University of Saskatchewan sociologist Peter S. Li concurs. In his essay The Chinese Minority in Canada , he claims “the usefulness of Chinese labour in mining, railroad construction, land clearing, public works, market gardening, lumbering, salmon canning and domestic service was well recognized by many employers and witnesses who appeared before a royal commission in 1885 and 1902.”

After the railway’s completion in 1885, the federal government imposed a $50 fee on any Chinese immigrant entering the country. The head tax, as it became known, was the government’s response to concerns in the labour sector and middle and lower classes of British Columbia about the growth of the Chinese population. The head tax was raised in 1900 to $100,  and then again to $500 in 1903.

The Chinese Immigration Act

On July 1, 1923, the federal government passed the Chinese Immigration Act. For Chinese-Canadians, Dominion Day became known as Humiliation Day. Those who paid the head tax were allowed to stay. Many were men and boys with families in China. The Exclusion Act meant that they would be separated from their relatives for almost 30 years. Li claims, “The absence of wives and family also meant that the growth of a second generation was delayed.”

For Chinese-Canadians, Dominion Day became known as Humiliation Day.

Following the Second World War, in 1947, the federal government repealed the Chinese Immigration Act. Along with this restoration of citizenship, Canada opened its doors to Chinese immigrants once again, and many Chinese-Canadians were able to bring their families into the country.

Redressing The Head Tax

In 1983, Leon Mark presented his head tax receipt for $500 to his Member of Parliament in Vancouver. He asked her to help him get a refund. After the government refused to refund Mark’s money, the Chinese Canadian National Council took up the cause. By 1984, the CCNC had signed up approximately 4,000 head-tax payers, their spouses or children.
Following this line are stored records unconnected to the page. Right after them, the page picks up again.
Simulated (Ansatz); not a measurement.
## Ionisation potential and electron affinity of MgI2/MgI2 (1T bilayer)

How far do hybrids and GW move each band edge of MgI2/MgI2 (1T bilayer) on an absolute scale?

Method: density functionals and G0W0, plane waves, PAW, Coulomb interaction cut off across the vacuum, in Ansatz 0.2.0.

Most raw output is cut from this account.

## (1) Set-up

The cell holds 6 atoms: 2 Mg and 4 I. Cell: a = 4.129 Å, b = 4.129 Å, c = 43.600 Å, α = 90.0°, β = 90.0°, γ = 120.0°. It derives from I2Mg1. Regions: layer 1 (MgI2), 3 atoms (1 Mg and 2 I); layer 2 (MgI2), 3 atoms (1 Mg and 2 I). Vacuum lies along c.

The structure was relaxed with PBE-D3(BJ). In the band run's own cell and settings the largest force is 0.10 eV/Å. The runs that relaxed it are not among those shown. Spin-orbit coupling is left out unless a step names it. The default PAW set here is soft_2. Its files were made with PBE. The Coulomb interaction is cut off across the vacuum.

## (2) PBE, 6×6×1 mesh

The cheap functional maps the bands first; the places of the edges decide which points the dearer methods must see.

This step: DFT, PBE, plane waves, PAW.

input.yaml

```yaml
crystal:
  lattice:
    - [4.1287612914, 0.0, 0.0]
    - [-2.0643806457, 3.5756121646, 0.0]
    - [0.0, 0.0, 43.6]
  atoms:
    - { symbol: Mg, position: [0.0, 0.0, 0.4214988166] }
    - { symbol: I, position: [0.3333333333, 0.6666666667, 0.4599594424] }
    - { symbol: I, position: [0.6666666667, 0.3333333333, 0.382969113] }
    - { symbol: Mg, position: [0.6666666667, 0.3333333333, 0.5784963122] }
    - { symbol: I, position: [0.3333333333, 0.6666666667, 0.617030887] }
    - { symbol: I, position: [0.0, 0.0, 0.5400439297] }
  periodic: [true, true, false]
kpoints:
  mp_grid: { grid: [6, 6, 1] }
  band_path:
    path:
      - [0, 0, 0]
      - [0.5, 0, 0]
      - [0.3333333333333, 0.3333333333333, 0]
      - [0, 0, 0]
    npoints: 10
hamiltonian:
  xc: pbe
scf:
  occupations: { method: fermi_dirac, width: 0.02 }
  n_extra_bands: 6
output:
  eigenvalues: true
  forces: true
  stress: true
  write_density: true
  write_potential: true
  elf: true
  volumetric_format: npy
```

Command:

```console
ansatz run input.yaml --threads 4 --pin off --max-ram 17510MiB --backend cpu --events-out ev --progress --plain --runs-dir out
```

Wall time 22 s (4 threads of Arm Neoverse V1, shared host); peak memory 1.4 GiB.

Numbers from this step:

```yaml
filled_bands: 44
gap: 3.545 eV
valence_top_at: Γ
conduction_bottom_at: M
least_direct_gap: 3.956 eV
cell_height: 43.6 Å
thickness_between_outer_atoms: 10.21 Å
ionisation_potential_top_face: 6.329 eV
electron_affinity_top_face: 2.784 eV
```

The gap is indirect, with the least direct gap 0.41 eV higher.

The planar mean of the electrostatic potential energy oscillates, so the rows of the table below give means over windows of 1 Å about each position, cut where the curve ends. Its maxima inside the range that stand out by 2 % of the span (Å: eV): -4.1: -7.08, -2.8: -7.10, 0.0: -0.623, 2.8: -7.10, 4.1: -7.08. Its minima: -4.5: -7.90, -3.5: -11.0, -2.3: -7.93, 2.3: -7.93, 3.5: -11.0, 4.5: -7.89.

The 1988 settlement between the National Association of Japanese Canadians and the government over the internment of Japanese-Canadians during the Second World War showed promise for the Head Tax Redress movement. But in 1994 the government stopped negotiating, and rejected the idea of redress. Little progress was made until 2000.

In December 2000, a head-tax payee, a widow of a payee, and the son of another brought a class action suit against the federal government. According to the CCNC’s Redress Campaign website, the case claimed that the government was “unjustly enriched by the Chinese Head Tax that was in violation of international human rights that existed at the time.” The Ontario Superior Court dismissed the case in 2001. In his ruling, Justice Cummings commented that the redress issue was a political matter; it was not a matter for the judiciary. He recommended that the federal government seriously reconsider redressing issues raised by the head-tax payers, their widows and families.

The dismissal was not a setback, however. “We knew that it might not win,” said Sid Chow Tan. “But we got the recognition.”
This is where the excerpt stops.